On the other hand, I disagree with the court's conclusion (5-4) that time had expired and the results had to be certified immediately. There was plenty of time to certify the results to meet federal requirements and it should have been left up to Florida and the Florida supreme court to determine whether the time had expired or not. I would have remanded the case to the Florida supreme court for further adjudication (possibly development of new recount rules) in accord with the equal protection findings above.

As far as the eminent domain cases you cite, I am familiar with neither.
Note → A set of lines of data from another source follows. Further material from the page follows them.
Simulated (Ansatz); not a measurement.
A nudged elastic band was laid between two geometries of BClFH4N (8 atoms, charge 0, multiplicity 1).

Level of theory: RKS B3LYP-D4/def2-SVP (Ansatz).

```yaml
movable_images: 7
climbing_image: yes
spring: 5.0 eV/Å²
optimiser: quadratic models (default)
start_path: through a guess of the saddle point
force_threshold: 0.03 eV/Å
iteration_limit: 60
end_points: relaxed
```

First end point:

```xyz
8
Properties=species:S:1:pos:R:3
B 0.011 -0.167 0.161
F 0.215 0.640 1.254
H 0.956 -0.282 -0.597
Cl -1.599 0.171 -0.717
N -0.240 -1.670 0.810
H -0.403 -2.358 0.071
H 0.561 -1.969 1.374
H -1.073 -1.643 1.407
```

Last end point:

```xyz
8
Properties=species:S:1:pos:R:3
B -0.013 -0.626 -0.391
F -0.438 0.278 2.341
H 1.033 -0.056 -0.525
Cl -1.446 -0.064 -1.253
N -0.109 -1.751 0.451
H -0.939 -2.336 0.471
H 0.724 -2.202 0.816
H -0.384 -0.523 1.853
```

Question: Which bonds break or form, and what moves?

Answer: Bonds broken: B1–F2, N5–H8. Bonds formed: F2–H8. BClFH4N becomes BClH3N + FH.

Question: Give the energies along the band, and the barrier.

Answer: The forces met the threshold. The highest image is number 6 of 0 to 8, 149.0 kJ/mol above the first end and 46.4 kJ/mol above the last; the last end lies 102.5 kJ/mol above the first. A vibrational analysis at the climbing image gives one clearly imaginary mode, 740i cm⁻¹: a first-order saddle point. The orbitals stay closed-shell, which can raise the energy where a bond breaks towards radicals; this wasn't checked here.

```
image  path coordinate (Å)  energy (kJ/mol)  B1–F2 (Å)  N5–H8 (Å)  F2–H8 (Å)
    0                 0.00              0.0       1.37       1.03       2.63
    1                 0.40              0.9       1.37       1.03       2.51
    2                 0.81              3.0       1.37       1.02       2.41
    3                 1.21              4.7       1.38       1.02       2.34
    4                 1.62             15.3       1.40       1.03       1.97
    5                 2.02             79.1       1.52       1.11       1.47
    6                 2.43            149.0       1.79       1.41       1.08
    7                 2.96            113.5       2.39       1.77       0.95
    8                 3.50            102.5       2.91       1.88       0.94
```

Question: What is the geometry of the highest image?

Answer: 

I will give you my perspective: eminent domain is a vestigial act of violence against property that we inherited from the medieval feudal paradigm, and it has no place in modern society. It is an offense against natural law and I wish the framers had done away with it altogether. That having been said, it is tolerated in this country with the restriction that it must be for public use and compensation must be provided.

So what is public use?

It is interesting to note, and Thomas' dissent in Kelo points this out, that eminent domain law has always been distinguished from nuisance law. The former entails a taking and therefore is more tightly regulated, whereas some light recourse might be given from nuisance. The US Constitution is silent on the matter of nuisance, which is left up to the states to regulate in accord with established jurisprudence (which does not include the possibility of taking). Therefore, what you refer to as "blighted areas" owned by "slumlords" might be rightly classified (and adjudicated) under nuisance theories. This limits the remedy, but such limits are just in that they respect the fundamental right to property and they are inherent in the fifth amendment's narrow wording. Additional color is provided on the matter of eminent domain and public use by Justice Thomas, who's much smarter than I am and whom I feel comfortable quoting:

The most natural reading of the Clause is that it allows the government to take property only if the government owns, or the public has a legal right to use, the property, as opposed to taking it for any public purpose or necessity whatsoever. At the time of the founding, dictionaries primarily defined the noun “use” as “[t]he act of employing any thing to any purpose.” 2 S. Johnson, A Dictionary of the English Language 2194 (4th ed. 1773) (hereinafter Johnson). The term “use,” moreover, “is from the Latin utor, which means ‘to use, make use of, avail one’s self of, employ, apply, enjoy, etc.” J. Lewis, Law of Eminent Domain §165, p. 224, n. 4 (1888) (hereinafter Lewis). When the government takes property and gives it to a private individual, and the public has no right to use the property, it strains language to say that the public is “employing” the property, regardless of the incidental benefits that might accrue to the public from the private use. The term “public use,” then, means that either the government or its citizens as a whole must actually “employ” the taken property. See id., at 223 (reviewing founding-era dictionaries).

And again

Tellingly, the phrase “public use” contrasts with the very different phrase “general Welfare” used elsewhere in the Constitution. See ibid. [omissis] The Framers would have used some such broader term if they had meant the Public Use Clause to have a similarly sweeping scope. Other founding-era documents made the contrast between these two usages still more explicit. [omissis] The Constitution’s text, in short, suggests that the Takings Clause authorizes the taking of property only if the public has a right to employ it, not if the public realizes any conceivable benefit from the taking.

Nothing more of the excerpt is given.